Watertight bulkheads would subdivide the vehicle deck and reduce the likelihood of a capsize, but they would also make loading the ferry with vehicles more difficult. A variation on the same theme is to create buoyant wing spaces, a watertight second skin on the vehicle deck inside the hull.
The most popular device is likely to be a fitting sponsons to the side of the hull – a kind of hollow metal compartment stretching about three-quarters of the way round the ship and acting as a permanent lifebelt. Sponsons would increase the righting moment of ferries. The vessels would be less likely to capsize, the passengers more likely to be sick.
The choice of which remedy is adopted is likely to vary from ship to ship. Although bulkheads impede loading, for example, this matters less on long hauls across the North Sea than it does on trips across the Straits of Dover, where a short turnaround time is of prime commercial importance.

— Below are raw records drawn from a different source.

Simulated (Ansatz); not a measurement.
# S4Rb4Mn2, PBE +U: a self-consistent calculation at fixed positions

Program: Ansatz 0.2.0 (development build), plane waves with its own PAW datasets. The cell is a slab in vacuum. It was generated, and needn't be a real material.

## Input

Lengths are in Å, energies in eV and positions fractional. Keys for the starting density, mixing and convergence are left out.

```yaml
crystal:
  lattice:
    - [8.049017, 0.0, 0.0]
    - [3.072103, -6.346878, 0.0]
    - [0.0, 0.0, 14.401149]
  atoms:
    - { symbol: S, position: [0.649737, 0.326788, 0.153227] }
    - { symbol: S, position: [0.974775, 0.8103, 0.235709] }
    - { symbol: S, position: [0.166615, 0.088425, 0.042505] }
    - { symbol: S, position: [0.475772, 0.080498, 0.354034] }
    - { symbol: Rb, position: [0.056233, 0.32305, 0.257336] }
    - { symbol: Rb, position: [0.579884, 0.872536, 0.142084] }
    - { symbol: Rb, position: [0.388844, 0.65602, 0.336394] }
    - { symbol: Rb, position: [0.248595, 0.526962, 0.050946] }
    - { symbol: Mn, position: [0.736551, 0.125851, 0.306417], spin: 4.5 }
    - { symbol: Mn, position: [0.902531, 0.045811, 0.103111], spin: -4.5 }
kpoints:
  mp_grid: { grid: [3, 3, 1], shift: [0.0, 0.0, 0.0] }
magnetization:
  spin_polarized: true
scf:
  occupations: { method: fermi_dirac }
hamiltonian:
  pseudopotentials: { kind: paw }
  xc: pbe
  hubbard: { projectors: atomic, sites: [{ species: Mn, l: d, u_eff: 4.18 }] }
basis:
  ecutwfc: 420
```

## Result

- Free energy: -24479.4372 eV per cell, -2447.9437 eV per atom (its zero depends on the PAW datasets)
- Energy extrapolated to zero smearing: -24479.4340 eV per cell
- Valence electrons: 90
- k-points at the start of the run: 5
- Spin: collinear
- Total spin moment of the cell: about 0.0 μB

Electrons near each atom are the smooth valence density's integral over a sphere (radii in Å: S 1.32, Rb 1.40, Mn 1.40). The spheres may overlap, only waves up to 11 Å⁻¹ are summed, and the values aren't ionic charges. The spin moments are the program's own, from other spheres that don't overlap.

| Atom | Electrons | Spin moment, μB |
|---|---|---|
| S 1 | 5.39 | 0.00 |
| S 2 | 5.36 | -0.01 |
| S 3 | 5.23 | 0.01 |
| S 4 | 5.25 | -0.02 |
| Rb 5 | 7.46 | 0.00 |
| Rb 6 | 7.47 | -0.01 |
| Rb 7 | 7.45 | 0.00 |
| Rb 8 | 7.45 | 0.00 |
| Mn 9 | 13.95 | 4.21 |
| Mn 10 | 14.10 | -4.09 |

According to the shipowners the cost of modifications could reach around 60 million Pounds for the British fleet of ferries operating on international voyages, and 25 million Pounds for the domestic fleet. The figures are effectively the bill for all British ro-ros, both passenger and freight. Although SOLAS rules cover only passenger to ro-ros, they also apply to those freight ferries which carry more than 12 lorry drivers as passengers. There will also be additional operating costs, and some berths may need to be modified to take the extra beam of a ferry with sponsons, for example. The shipowners say that the cost will mean higher fares.